Lowell Libson & Jonny Yarker Ltd

  • Pen and ink and grey wash
  • 11 × 7 ⅛ inches · 279 × 181 mm
  • Signed lower right, ‘Jos. Wilton. Sculptor. Incr.’
    Inscribed: ‘Mural monument for an Officer of the Army’,
    Inscribed on the top of the monument ‘D.O.M’
    Inscribed on monument, to the left of the shield ‘Shield for Coat of Arms...’
    ‘Scale of four feet’ (lower centre under scale bar).
    Watermark: Brittania
    Drawn c.1760

Collections

  • Sir Bruce Stirling Ingram, O.B.E., M.C., F.S.A. (1877-1963);
  • Sotheby’s, 21st October 1964, part of lot. 196;
  • Christopher Powney acquired from the above;
  • W A Brandt (1902-1978) acquired from the above on 14th December 1964 [£30];
  • by descent to 2024

This drawing by the sculptor Joseph Wilton of a design for a ‘Mural Monument for an Officer of the Army’ was almost certainly made speculatively to show prospective clients offering powerful evidence for the role drawing occupied in a successful sculptor’s workshops. 

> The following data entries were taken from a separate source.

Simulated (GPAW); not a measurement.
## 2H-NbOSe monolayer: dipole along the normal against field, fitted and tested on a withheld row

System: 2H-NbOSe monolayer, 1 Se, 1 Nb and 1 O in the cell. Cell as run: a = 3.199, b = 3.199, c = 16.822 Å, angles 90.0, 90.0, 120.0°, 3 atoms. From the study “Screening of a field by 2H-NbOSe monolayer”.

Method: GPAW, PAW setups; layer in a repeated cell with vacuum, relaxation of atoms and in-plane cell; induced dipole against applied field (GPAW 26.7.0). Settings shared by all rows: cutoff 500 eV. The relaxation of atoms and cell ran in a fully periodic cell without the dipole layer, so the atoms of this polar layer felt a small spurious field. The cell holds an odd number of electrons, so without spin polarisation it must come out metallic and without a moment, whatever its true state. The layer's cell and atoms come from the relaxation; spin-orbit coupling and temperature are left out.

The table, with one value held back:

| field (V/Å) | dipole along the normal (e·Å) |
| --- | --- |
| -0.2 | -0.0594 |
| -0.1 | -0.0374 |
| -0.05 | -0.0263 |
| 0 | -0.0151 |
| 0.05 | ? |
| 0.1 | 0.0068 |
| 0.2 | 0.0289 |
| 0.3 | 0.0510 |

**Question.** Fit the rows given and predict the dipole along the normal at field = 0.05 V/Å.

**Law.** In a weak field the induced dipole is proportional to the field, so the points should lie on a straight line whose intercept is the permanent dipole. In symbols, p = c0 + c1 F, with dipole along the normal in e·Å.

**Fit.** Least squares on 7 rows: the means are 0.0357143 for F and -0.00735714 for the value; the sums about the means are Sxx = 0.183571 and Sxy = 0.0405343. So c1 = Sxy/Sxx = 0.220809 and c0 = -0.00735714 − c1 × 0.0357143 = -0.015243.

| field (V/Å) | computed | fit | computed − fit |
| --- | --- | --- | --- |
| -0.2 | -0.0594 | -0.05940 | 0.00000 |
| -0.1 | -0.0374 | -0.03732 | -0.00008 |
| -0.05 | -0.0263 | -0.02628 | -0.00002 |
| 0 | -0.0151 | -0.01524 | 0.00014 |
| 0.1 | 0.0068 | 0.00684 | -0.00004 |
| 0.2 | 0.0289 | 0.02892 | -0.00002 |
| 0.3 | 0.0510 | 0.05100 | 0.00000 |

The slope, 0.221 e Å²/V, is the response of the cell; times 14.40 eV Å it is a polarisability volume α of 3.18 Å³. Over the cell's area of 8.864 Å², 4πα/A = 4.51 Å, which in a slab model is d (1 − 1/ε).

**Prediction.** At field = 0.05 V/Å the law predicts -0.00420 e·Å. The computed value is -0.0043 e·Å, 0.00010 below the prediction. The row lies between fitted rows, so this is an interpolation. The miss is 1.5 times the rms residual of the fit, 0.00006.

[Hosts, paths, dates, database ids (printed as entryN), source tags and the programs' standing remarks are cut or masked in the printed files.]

Wilton was working at the height of the Seven Years’ War, when Britain was engaged in a major global conflict and could therefore expect a stream of commissions for monuments commemorating fallen soldiers. Wilton’s studio supplied monuments globally including an equestrian statue of George III for New York (which was famously destroyed in 1776), statues of William Pitt the elder for Cork, New York and Charles Town, West Virginia, a funeral monument to Basil Keith, governor of Jamaica and a bust of George III erected in Montreal, as well as a series of private funerary monuments in the British West Indies. The present design is typical of Wilton’s refined neo-classicism, conceived as a hanging trophy of modern arms – rifle and sword are clearly visible - with a simple oval tablet left blank for the dedicatory inscription, Wilton has created an adaptable design suitable for any ecclesiastical setting. This drawing comes from a large album of designs which were dispersed in 1964, as an archive they collectively offer fascinating evidence of Wilton’s commercial model and the vital place works on paper occupied in his workshop practice. Wilton inherited a substantial income from his father, preferring to live the life of a gentleman he left much of the carving to his studio assistants.